BOOK REVIEW
Circus: A Traveling Life
In Sally Mann’s words, “Quintana takes off where my heroes Bruce Davidson, Diane Arbus and Mary Ellen Mark left off—she clearly enjoys the same level of trust and intimacy as they did. Beautiful pictures.”
For a decade, photographer Norma I. Quintana followed a traveling one-ring circus as it journeyed across America, photographing its acrobats, aerialists and artists. Not satisfied to snap images from the stands, Quintana photographed her subjects in motion, perfecting their craft as well as capturing the everyday lives of these performers when they were out of the limelight.
Quintana's project joins a universal and long-standing tradition of circus photography, alongside the work of Diane Arbus, Jill Freedman and Edward Weston. Like these old masters, Quintana created her rich, black and white portraits using an analog camera (in this case, a medium-format Hasselblad). When asked about the challenges of capturing artists in motion without the safety net of a digital camera, Quintana said, "I learned to trust my own vision and imagination in the face of unforeseen events. I tried to capture these values through my lens, just as I was captured by the circus."

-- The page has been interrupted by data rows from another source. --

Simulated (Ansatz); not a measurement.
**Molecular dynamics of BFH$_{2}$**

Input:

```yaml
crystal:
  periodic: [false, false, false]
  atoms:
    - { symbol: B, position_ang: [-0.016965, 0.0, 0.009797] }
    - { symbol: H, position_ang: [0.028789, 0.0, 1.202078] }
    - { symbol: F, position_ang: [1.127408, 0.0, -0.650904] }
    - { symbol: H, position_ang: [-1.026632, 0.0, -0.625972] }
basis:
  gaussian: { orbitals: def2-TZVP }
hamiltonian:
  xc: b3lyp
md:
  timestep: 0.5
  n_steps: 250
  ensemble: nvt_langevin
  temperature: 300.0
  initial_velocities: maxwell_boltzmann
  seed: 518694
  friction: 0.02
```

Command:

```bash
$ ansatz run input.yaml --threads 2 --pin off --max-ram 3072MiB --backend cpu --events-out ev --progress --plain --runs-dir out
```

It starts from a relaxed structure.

Besides her intuitive sense of performance, Circus also displays a marked sense of intimacy. Quintana achieved this by slowly introducing herself into the community of performance families.
As author Mona Simpson writes in her introduction to the book, "The trust between photographer and subject that developed over time is evident. Quintana took her time learning the lineage of these circus families. She presents them not as freaks or compulsives, but as workers in a private, insular, now almost-extinct world."